BEL CANTO    by Ann Patchett

In a remote town in South America a birthday party is held for a Japanese businessman, Mr. Hosokawa.  He is the hope of the people.  Will he or will he not open a factory here in this desperate town?  To persuade him, the government has brought in a famous opera singer, Roxanne Coss, to perform at the gala.  The beautiful evening ends there as terrorists invade the home of the Vice President and hold the guests hostage.

What starts as bewilderment and dread slowly changes into an unlikely scenario of friendship, compassion and love.

While the hostages and their captors are from various countries and speak different languages, they seem to communicate well through other means.  They understand each other better than those who have known them for a lifetime.

As time stands still inside the Vice President's compound the line between prisoner and captor are blurred.  Life is going well for all involved however the reader knows something has got to give.



'bel canto' : n. A lyrical style of operatic singing using rich broad tone and smooth phrasing.

Ms. Pachette has created a beautiful novel that reads like an opera sounds

A happy celebration taken over by an unhappy militant organization using force to achieve freedom. The seige, an event the guests could not have anticipated. By page nine the reader is viewing the party in the past tense. It is not the party that matters it is the events which follow that mold and create the characters of Bel Canto. The guests begin the evening as strangers and enemies to become friends and lovers. These souls are now changed forever. As 'Bel Canto' reaches its crescendo and final note it is evident that there will not be a happy resolution to this story. In true operatic style, the final note of the song will be tragic.

The book left me with the desire to see an opera and experience first hand this art form that originates from the 17th century.

Stella's Boutique Rating 79/100 

Maxine's Aria

A group of revolutionaries conspire to kidnap a dignitary from their country who is having a birthday party for a possible economic saviour in Mr. Hosokawa.  This act is skewed and the terrorists decide to hold the entire guest list hostage.

Early on I feel Patchett encourages the reader to sympathize with the terrorists and hostages. The distinction between the two groups becomes distorted and we see a common denominator emerge - humanity.

I love the way the author had each character take stock of their life and redefine their new normal.  They were no longer employee, husband, businessman, wife; they were just people trying to survive and faced with their own mortality felt they should spend their time being and doing what they loved.  I really noticed this with the Vice President.  Enough said.

Mr. Hosokawa led a typical life.  He married properly.  He rose to the top and acted honourably.  He had children but did not know them really.  He isolated himself at work.  Now, surrounded by his one true passion, 0pera, he has come alive and has decided to reexamine how he will spend his time in captivity and perhaps for the rest of his life.  Gen too develops into a new person.  I had a strong connection to this character.  He stayed with me long after the last page was read.

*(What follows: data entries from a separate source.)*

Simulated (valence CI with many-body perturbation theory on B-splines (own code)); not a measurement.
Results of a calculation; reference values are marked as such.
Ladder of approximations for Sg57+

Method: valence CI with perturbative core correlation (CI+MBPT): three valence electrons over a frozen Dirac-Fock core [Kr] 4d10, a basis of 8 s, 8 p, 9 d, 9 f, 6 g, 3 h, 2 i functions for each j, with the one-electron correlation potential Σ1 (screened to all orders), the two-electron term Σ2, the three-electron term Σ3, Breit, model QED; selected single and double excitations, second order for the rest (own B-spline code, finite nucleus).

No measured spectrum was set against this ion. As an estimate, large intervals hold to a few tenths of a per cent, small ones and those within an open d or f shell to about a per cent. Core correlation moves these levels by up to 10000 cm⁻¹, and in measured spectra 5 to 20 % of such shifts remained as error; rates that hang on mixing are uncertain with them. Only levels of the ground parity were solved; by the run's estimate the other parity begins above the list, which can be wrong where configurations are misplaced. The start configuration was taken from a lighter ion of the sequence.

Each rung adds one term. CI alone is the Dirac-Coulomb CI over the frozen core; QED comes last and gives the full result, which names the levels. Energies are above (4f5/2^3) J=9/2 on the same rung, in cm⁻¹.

The beginning captured my attention but felt the middle dragged.  The ending was expected yet dreaded.

The one character I have failed to mention is Opera.  I am not knowledgeable about this art however something resonated inside me when the author describes the audience when Roxane and later Cesar perform.  I want to feel that.  Maybe that is what I gained from this novel, a need to experience the musical drama known as Opera.